Algeria: Founder of Major Terror Group Surrenders


January7, 2007: As Algeria and the U.S. exchange information on Algerian Islamic terrorists, they find a common pattern. Many Algerian terrorists, who have "disappeared" from view in Algeria, are showing up in Iraq (where they are killed, captured or mentioned by prisoners),  in a Western prison, or under surveillance by Western security agencies. Fewer Algerians are going ti Iraq, apparently after noting the high probability of getting killed or captured there. Algerian terrorists are trying to establish themselves in the West (Europe, Canada, Australia.) The GSPC members share information via the Internet on how to work the legal and social welfare systems of Western countries, in order to stay out of jail, and get the local governments to pay for living expenses. But known GSPC members are closely watched, and know they will be picked up if they are caught planning an terrorist operations. GSPC members are also active in Arab countries, but this is more dangerous. Especially in North Africa, counter-terror operations are very active, and effective. Morocco and Libya are particularly energetic in hunting, and catching, Islamic terrorists (who threaten the local governments). Meanwhile, the GSPC leadership insists that it will carry on the struggle to establish an Islamic state in North Africa, and, in a telling and pathetic gesture, publicly calls on Osama bin Laden for "instructions."

January 2, 2007: Hassan Hattab, one of the founders of the GSPC, and about a hundred of his followers, have accepted the government amnesty. Hattab was ousted as leader of the GSPC in 2001, and his successor was killed in 2004, and GSPC has been shrinking ever since. Hattab has pretty much stayed in the background since 2001, when more radical members of the GSPC pushed a program of more violence. This turned most Algerians against the Islamic radicals, and led to the collapse of the GSPC.

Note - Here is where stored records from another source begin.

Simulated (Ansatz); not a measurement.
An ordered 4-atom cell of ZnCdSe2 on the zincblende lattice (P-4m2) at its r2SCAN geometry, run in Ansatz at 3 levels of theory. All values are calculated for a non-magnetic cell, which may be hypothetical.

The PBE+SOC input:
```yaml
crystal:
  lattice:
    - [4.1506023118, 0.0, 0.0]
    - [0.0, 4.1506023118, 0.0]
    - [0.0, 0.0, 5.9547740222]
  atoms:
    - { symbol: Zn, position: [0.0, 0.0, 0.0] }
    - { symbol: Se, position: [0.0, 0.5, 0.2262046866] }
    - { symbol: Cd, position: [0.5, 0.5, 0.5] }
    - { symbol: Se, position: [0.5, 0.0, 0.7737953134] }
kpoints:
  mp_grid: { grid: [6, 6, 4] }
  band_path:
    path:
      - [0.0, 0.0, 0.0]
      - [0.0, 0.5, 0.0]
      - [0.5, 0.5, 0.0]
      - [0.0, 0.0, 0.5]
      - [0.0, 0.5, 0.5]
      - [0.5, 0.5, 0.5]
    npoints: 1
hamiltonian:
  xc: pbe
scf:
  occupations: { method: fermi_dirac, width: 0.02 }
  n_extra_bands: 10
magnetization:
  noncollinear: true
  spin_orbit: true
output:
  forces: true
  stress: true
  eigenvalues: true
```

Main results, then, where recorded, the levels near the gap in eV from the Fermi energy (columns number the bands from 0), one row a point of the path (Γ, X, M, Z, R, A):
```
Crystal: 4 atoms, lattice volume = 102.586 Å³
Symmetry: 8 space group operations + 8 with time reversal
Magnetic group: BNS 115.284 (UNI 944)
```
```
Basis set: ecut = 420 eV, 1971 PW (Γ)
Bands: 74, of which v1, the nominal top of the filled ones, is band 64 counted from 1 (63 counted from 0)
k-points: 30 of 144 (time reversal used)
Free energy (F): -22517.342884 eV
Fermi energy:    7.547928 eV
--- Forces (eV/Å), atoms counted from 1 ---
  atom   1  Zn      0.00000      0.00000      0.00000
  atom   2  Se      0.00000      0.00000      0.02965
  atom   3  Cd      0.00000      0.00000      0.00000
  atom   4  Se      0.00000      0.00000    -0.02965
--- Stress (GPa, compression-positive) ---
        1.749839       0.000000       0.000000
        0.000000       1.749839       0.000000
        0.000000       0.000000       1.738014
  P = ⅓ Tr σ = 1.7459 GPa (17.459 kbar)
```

December 31, 2006: Police arrested two Tunisians, who admitted that they had entered Algeria, via Libya, with the help of Islamic terrorists, to work with the GSPC. 

December 24, 2006: On the advice of French security officials, next month's "Dakar Rally" (a vehicle race across the Sahara) will skip Mali. There is fear that Algerian Islamic terrorists (belonging to GSPC) are in the area, and might ambush or kidnap some of the racers. American Special Forces have been training Mali security forces for some time now, but the area where the GSPC remnants can hide out is vast, and controlled by tribes more congenial to Islamic radicalism, than to their own government. 

December 22, 2006: A major sweep, some fifty kilometers east of the capital, resulted in three Islamic terrorists dead, and 14 arrested. Some of the arrested were also working with criminal gangs, which is a typical method for terrorists to support themselves, and gain access to goods and services available via the criminal underground.